PARIS — France will provide €2.1 billion to state-controlled energy incumbent EDF to help the company tackle financial difficulties and bear the cost of the construction of new nuclear reactors.
“This capital increase decision should open a new page in the history of EDF,” France’s Economy and Finance Minister Bruno Le Maire told reporters on Friday in announcing the decision.
“The objective is to allow EDF to restore its accounts, to invest in the future and to be able to carry out the investment projects announced by the President of the Republic in Belfort in the best possible financial, economic and technological conditions,” Le Maire said. French President Emmanuel Macron announced last week that EDF will build six new nuclear reactors.
Le Maire said EDF’s financial difficulties are mainly due to a drop of electricity production and that the company’s expected revenue from energy production in 2022 will be €11 billion less than expected.

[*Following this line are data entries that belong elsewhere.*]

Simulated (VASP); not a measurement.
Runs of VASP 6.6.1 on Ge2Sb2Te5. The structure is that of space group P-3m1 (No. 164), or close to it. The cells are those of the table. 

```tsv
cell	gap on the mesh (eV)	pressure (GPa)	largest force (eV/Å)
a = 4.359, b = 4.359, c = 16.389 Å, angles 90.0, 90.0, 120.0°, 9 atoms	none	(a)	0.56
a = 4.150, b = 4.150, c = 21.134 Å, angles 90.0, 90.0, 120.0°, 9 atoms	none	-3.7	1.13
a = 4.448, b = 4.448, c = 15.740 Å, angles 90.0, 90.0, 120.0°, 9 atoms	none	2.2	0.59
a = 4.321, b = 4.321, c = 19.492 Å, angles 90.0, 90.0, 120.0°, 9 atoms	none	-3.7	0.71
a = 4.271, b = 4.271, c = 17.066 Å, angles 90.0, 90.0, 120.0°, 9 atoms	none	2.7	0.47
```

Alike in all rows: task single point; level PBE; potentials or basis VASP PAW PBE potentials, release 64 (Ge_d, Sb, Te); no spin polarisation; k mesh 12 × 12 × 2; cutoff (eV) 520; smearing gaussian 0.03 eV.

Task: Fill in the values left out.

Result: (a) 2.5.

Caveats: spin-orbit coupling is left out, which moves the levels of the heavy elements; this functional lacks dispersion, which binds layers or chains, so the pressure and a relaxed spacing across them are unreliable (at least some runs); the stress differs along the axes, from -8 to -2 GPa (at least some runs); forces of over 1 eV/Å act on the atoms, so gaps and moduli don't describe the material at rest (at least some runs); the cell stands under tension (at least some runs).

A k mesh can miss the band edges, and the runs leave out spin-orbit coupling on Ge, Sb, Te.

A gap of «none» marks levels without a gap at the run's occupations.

EDF has had to bear the cost of government measures to cap energy prices. Le Maire argued that this was not the main reason for helping EDF. Last week EDF also purchased GE’s nuclear steam turbines business.
The state holds 83.88 percent of EDF’s shares. The public support comes as part of a wider €2.5 billion capital increase announced Friday. Le Maire hoped that the state support will send “a signal to private investors.”
Paris and Brussels discussed a reform of EDF to make France compliant with the bloc’s competition rules, but the project was abandoned last summer.